WARSAW (Reuters) - Poles should not be allowed to vote online because the Internet attracts people who watch “pornography while sipping a bottle of beer”, a former prime minister told his party’s Web site.
Jaroslaw Kaczynski and other leaders of his conservative party have said they wanted to rejuvenate their ranks and reach out to Internet users after losing power last October when younger voters flocked to their centre-right rivals.
Poland’s election commission is floating proposals such as allowing people to vote online to boost turnout.
“I am not an enthusiast of a young person sitting in front of a computer, watching video clips and pornography while sipping a bottle of beer and voting when he feels like it,” he was quoted as saying on his party’s revamped Web site.

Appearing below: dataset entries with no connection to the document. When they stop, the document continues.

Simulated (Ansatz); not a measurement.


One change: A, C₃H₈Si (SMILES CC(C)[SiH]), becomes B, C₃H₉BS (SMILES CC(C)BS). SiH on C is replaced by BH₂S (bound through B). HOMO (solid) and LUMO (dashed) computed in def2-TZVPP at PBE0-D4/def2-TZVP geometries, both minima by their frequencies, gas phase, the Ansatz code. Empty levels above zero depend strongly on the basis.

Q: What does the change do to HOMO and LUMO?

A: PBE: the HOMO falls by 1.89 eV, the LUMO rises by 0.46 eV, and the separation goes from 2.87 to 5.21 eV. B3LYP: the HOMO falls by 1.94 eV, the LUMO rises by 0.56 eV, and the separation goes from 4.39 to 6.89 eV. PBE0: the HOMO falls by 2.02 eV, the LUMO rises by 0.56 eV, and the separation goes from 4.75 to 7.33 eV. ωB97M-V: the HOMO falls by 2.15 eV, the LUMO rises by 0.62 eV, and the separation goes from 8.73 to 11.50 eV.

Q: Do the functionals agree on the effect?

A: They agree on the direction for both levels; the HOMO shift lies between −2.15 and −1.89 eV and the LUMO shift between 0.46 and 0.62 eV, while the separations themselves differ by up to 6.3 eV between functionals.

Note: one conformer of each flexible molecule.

He added that Internet users are “the easiest group to manipulate, to suggest who to vote for.”
Kaczynski, who admits to not using a cell phone or having a bank account, and his party have stumbled in other recent efforts to attracted younger supporters.
Last month party officials sparked chuckles among the fans of “The Matrix” franchise by comparing Kaczynski’s successor Donald Tusk to Neo, the movie’s hero pursued by evil Agent Smith and his look-alikes.
Kaczynski ruled Poland with his twin brother Lech, the president. Since leaving office he had unsuccessfully sought to retain his secret service agents because he feared being mistaken for his brother.